The Black Heart Procession

Amore Del Tropico (2002)

Jordan Rogowski

Bands often talk of dark themes, or dark atmospheres to their music, and what it usually boils down to is trite lyrics about heartbreak. That however is not the way of these San Diego natives. This is dark. It is slow, it is brooding, it is methodical. Its emotion resting in the deep baritone of Pall Jenkins, in the drowsy guitar playing of Tobias Nathaniel, in haunting piano melodies, it's all so gorgeously mapped out that you cannot help but be engrossed in these songs of love and loss.

Amore Del Tropico, the band's fourth proper full-length, finds them in much the same niche they had occupied for so long. Songs so melancholy, songs that dig so far into the very pits of despondency, that you cannot help but be affected by what you're listening to. The reflective and eloquent lyrical matter does nothing if not further the somber mood established by the band. Introspective, without ever venturing into any of the cliché traps so many bands do, they make no qualms about what they're saying. These songs are about love, they are about desperation, and many of those very things that, when woven together, make up the human fabric. Only, these lyrics are set on a backdrop that actually fits them. Not poppy guitars and three-part melodies, but eerie organs, whimsical percussion, and dreary piano playing. It may sound a tad melodramatic, but consider the subject matter. An interwoven story about a man driven to violence against his lover by an insatiable need to belong.

A story like that cannot be presented by bright, cheery pop music, it must be delivered in a manner that suits it. These morose arrangements are just what the Black Heart Procession needs to be playing. "Broken World" features some especially sinister, low-key vocals, while the bass drum is tactfully, but ever so lightly pounded in the background, with the perfect plucking of chords slowly but surely pushing everything along.

"Did You Wonder" presents the more up-tempo side of the band, if it can truly be called that. The pace is indeed quicker, but it doesn't feel fast. The vocals are still just as ominous, the overall feeling just as desolate. Continuing with the linear fashion in which the story is told, the final song, "The One Who Has Disappeared," is the song that's supposed to tie the loose ends up for good. "This is for forgiveness so they say, I'm the one, I'm that one / Who has no name, I have no name / I am the one who disappeared, the way you look through me / I know I am the one who has disappeared," laments Jenkins. Each word so deliberately chosen, so expertly delivered. The kind of emotion that can be neither replicated nor fabricated, the album is ended on the most heartbreaking of notes.

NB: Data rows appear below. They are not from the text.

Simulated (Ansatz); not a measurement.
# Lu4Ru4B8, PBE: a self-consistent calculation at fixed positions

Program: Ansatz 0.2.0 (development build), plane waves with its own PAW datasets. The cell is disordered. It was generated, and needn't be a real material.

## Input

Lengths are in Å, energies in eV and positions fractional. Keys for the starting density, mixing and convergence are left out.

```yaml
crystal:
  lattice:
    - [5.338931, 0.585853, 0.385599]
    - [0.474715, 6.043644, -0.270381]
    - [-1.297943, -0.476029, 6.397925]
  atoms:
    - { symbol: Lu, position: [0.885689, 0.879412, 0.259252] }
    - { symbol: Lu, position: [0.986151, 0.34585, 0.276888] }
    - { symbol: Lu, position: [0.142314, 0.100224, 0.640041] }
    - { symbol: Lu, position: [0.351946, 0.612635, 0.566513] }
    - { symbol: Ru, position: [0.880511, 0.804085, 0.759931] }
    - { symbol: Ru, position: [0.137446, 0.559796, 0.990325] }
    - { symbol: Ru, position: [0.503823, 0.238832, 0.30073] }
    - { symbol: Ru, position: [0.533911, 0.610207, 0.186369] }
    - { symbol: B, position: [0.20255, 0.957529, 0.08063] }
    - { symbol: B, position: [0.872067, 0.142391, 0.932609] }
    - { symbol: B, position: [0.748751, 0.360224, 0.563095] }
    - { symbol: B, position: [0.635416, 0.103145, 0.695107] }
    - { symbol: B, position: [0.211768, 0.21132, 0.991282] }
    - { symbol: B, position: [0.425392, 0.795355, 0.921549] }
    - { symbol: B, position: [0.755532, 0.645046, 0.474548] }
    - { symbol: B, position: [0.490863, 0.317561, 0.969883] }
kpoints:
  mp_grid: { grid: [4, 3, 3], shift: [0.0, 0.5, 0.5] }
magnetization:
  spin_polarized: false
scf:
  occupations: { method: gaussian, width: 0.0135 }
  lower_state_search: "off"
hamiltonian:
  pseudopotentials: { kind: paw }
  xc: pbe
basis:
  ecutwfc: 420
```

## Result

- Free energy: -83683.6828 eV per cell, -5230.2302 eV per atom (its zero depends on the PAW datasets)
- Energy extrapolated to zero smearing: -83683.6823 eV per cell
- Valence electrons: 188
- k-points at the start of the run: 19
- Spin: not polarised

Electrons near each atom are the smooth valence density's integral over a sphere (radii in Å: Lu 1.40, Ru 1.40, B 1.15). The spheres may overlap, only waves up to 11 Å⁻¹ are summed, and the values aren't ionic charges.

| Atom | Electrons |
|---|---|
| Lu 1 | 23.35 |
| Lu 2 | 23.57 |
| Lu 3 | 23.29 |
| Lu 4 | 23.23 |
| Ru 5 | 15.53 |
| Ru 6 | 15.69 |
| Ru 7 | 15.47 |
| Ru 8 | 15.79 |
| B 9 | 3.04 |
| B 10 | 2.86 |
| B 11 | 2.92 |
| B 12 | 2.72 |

A record like this has the ability to really transform the thoughts and emotions of anyone listening. It demands attention, demands a true listening experience; these aren't some whiny, depressed songs. Each song has an incredible gravity to it, the power to grip and enthrall you, to help you wade through the unrest and discontent the lyrics feed off of. This is a dark record, the dark record so many bands wish they could write, the dark record with reason for its sorrow. The dark record that will take you to the pits of your heart, and make you truly question what it took to get there.